Friday, July 31, 1998

A People of Memory



Rabbi Michael Feshbach
Temple Beth Am
Williamsville, New York

It will be a "what I did on my summer vacation tale" I will probably never forget. Although I would like to. We were in San Diego in late June, for a week of vacation prior to a rabbinic convention in Anaheim. We were getting ready to leave San Diego, and we wanted to go to Tijuana for the day. We checked out of the hotel, and got ready to go to Mexico. We never made it. But we suspect that our rented mini-van might have made it there ahead of us.

As Julie was checking out of the hotel, I went to the hotel's parking lot to retrieve the van. I went to the spot where I knew I had parked it... and it was not there. My immediate thought, of course, was the same feeling that many of us have when standing in a parking lot wondering where on earth we had put our car a couple of hours before. My first instinct... was to question my memory. (My memory was fine, by the way. The van -- and our two car seats -- was indeed gone. Next time I'll think twice about that supplemental insurance they offer.)

Memory is a precious and so fluid thing, for individuals -- and for communities.

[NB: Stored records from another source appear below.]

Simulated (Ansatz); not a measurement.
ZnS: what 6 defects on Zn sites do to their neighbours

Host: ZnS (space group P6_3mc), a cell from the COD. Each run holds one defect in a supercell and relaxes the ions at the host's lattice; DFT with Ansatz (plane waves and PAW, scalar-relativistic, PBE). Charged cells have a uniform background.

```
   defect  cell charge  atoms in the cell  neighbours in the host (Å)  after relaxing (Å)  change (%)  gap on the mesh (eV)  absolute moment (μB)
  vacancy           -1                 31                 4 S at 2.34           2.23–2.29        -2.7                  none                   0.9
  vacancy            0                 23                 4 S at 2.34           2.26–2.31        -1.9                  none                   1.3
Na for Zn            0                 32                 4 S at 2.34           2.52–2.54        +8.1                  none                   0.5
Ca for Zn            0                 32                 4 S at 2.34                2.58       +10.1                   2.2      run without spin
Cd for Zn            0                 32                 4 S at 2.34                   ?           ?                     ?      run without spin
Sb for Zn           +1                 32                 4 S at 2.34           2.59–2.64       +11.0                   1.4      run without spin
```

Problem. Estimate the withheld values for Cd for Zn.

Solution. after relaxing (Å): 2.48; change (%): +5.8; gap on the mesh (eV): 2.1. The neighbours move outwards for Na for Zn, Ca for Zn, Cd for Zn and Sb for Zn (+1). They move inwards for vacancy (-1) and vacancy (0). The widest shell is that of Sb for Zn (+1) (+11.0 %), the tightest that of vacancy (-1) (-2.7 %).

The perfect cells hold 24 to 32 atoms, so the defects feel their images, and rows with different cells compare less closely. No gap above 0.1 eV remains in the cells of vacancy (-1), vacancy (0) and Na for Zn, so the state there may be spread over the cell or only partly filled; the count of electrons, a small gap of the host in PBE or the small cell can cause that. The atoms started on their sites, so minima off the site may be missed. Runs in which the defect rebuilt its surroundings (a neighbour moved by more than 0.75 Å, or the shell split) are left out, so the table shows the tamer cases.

Sharing and shaping the stories of our lives, we seek to take the seeds of recollection inside of us, and plant them in a permanent way, to move from story to history. Just as it is important for people to share the stories of themselves with others, so, too, must a community from time to time seek to assure itself about the future by recalling a continuity with the past. To review the journey. To tell the tale. To share the story of yesterday with the community of today.

We Jews have been called a people of memory. We are blessed with a long tale to tell, with a journey that has lasted for almost four thousand years. We are burdened with moments of torture and pain, ennobled by visions of glory, and triumph, and the simple and sublime transmission of our heritage, from generation, to generation, to generation.

And yet, as I stood there in that parking lot in San Diego questioning memory and sanity, I learned another lesson as well. That we are shaped by our memory, but we are not fully defined by it. For there are times when the stories -- and answers -- of the past fail to soothe the soul. There are times when, in panic or consternation, they fail to come to mind. And there are times, as well, when doing things just because that is how they have always been done will not do at all.

Do you remember the story of the pot roast? (What? You don't? But, you must have heard it somewhere!) A mother, in cooking a meal (this story has only women cooking; it is in no way meant to imply that men can't cook), takes one end of a brisket, cuts it off, and throws it out. She does the same thing to the other end. Her daughter asks her what she is doing. Why she is throwing out the two ends of the meat. (If you are a vegetarian, substitute: tofu loaf. No actual animals were harmed in the writing of this column.) The mother replies: "I don't know. That is the way my mother always cooked the meat. You know, let's go ask her." The pair then go to grandma, who says the same exact thing. The three women now go to the great-grandmother, conveniently still alive and able to answer the troubling question.

"Great grandmother," the young girl asks, "why, when you were baking a brisket, did you cut off one end, throw it away, then cut off another end, and throw it away?" "Oh, that," the woman replied. "I remember doing that! It's because I only had a pot so big," and she gestures, making a size smaller than a whole brisket might have been expected to be.

We are, indeed, powerfully shaped by our past, in more ways than we will ever know (except for those of us with the patience, energy and insurance plans to spend multiple years in Freudian-style analysis). But when memory fails, old answers don't work, or something truly new arises, it is the way we adjust, the way we innovate, the way we change that serves as the guarantor of the future.

There is an old, traditional adage that "chadash, asur min haTorah." Anything new, anything innovative, anything not found in the vast data banks of experience of our people's past -- is forbidden by the Torah. But it is an adage of those afraid of change, afraid to stand on that perilous bridge between what was and what may yet come to be.

Memory is one tool which makes us who we are. But there is another. It is called adaptability. And blended, the one with the other, the knowledge of the past and the spontanaity of the moment, the way we react to the new... when the two work together well, that is called growth.

May we all be able to get from here to there in healthy growth... but, also... with all our future rental cars intact.